1. To our regret, we cannot agree with the majority’s finding that there has been no violation of Article 14, taken in conjunction with Article 8, on account of the inability of the first and second applicants to obtain employment in the private sector.

In our opinion, this case raises at least two serious problems of interpretation of the Convention, but neither of them have been resolved in a satisfactory manner.

2. The position of the majority is based on the finding that neither the first nor the second applicant “plausibly demonstrate[d] that a discriminatory act [had] occurred” (paragraph 107). Only after such a “plausible demonstration” has been successfully made by an alleged victim, and only then, will the burden of proof shift to the Government. The majority refer here to paragraph 36 of the Rainys and Gasparavicius v. Lithuania judgment (nos. 70665/01 and 74345/01, 7 April 2005), but it should be noted that the term “plausibly demonstrated” is absent from that paragraph.

We are not convinced that the “plausible demonstration” requirement can be applied in the present case. Both of the applicants in question claimed to be victims of the continuing existence of the KGB Act. As the Court has held on several occasions (starting with the Klaas [3] , Marckx [4] and Dudgeon [5] cases), the mere existence of legislation permitting interference with a Convention right may be sufficient to confirm the standing of all those who are affected by it. Therefore, a practical attempt to circumvent such legislation cannot necessarily be required. This would be particularly problematic in situations where such an attempt could expose the applicant (or any cooperating persons) to a criminal or administrative penalty. In such situations, applicants can only be required to demonstrate that they fall within the scope of the disputed legislation.

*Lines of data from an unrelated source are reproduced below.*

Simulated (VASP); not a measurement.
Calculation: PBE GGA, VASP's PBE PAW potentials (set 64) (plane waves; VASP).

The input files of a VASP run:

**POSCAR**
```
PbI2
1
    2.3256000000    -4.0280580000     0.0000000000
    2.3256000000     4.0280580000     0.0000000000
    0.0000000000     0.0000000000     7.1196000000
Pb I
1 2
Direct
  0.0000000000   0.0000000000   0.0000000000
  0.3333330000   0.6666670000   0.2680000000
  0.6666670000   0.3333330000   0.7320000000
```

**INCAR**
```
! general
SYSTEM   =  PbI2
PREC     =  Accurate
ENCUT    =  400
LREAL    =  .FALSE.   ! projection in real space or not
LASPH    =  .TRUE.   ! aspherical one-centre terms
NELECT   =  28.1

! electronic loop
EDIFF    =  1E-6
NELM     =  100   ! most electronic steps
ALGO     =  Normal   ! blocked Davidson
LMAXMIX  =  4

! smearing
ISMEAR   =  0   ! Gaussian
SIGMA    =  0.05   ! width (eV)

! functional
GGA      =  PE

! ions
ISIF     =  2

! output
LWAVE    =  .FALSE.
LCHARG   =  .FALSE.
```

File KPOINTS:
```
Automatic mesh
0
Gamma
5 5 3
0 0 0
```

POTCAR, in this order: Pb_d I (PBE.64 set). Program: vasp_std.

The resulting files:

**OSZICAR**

3. There is no doubt that the applicants, as former KGB agents, fell at the material time within the scope of the KGB Act. This was also confirmed by the Court in its 2004 and 2005 judgments.

In our opinion, nothing changed in the applicants’ situation following those judgments, at least not until the expiry of the KGB Act. Although the Government informed the Committee of Ministers of their intention to amend the Act, no modification took place. It is true that the Supreme Administrative Court expressed an opinion that the Court’s judgments prevailed over the KGB Act, thus removing the employment ban imposed by the Act. However, a practical attempt by the third applicant failed as the Supreme Court held that the refusal to reinstate him was unlawful, but nevertheless valid (“while the KGB Act ... is still in force, the question of reinstating ... may not be resolved favourably” – see paragraph 58 of the judgment). It can reasonably be assumed that, had the first and second applicants attempted to obtain one of the “proscribed employments”, the same conclusion would have applied to their cases. It seems that there was no effective remedy available to the applicants and that, therefore, they could not be expected to bring legal proceedings with no prospect of success.

It should also be noted that, since under the KGB Act a potential private-sector employer risked an administrative penalty, the prospects for the applicants to be recruited were at best illusory.

This state of the domestic law and jurisprudence should be regarded as a sufficient demonstration that the first and second applicants continued to be affected by the employment ban. This shifts the onus to the Government and it seems obvious that the Government were not able to plausibly demonstrate that no discrimination had taken place in those applicants’ cases.

4. The lack of any practical attempt to test the continuous applicability of the KGB Act does not remove the victim status of the first and second applicants.

5. Therefore, a violation of Article 14 in conjunction with Article 8 should have been found in the present case. In our opinion, the mistake of the majority was to apply the “plausible demonstration” requirement to a case in which legislation constituted the direct source of interference. This mistake is, at least in part, due to the lack of clearly established criteria on “victim status” and “practical attempts” in such cases. As the present judgment may contribute to further confusion, it may be time for the Grand Chamber to clarify the issue.

6. Nor is there any clarity as to the question whether there can be a separate violation of Article 46. There are conflicting approaches in the case-law and it may now be appropriate for the Grand Chamber to intervene in the Emre [6] ‑ Ilinden [7] controversy, as also observed in Judge Keller’s separate opinion. The present case would offer a perfect opportunity for such intervention. The original judgments have not been implemented, the Committee of Ministers has been unable to ensure compliance, and the situation has evolved into a continuous (or new) violation.

7. In brief, we are not only of the opinion that the case was wrongly decided. We are also convinced that both of the above-mentioned problems should be characterised as serious questions affecting the interpretation and application of the Convention within the meaning of Article 43 § 2 of the Convention and, therefore, should attract the interest of the Grand Chamber.

[1] Background Paper prepared by the Organising Committee for the Opening Seminar of the Judicial Year of the ECHR, 31 January 2014, Implementation of the Judgments of the European Court of Human Rights: A Shared Judicial Responsibility? (available at http://www.echr.coe.int/Documents/Seminar_background_paper_2014_ENG.pdf).

[2] Linos-Alexander Sicilianos, ‘The Involvement of the European Court of Human Rights in the Implementation of its Judgments: Recent Developments Under Article 46 ECHR’, 32 Netherlands Quarterly Of Human Right s 3 (2014), 234–262.

[3] Klaas v. Germany , 22 September 1993, Series A no. 269.

[4] Marckx v. Belgium , 13 June 1979, Series A no. 31

[5] Dudgeon v. the United Kingdom , 22 October 1981, Series A no. 45

[6] Emre v. Switzerland (no. 2) , no. 5056/10, 11 October 2011.

[7] The United Macedonian Organisation Ilinden – PIRIN and Others v. Bulgaria (no. 2) , nos. 41561/07 and 20972/08, 18 October 2011.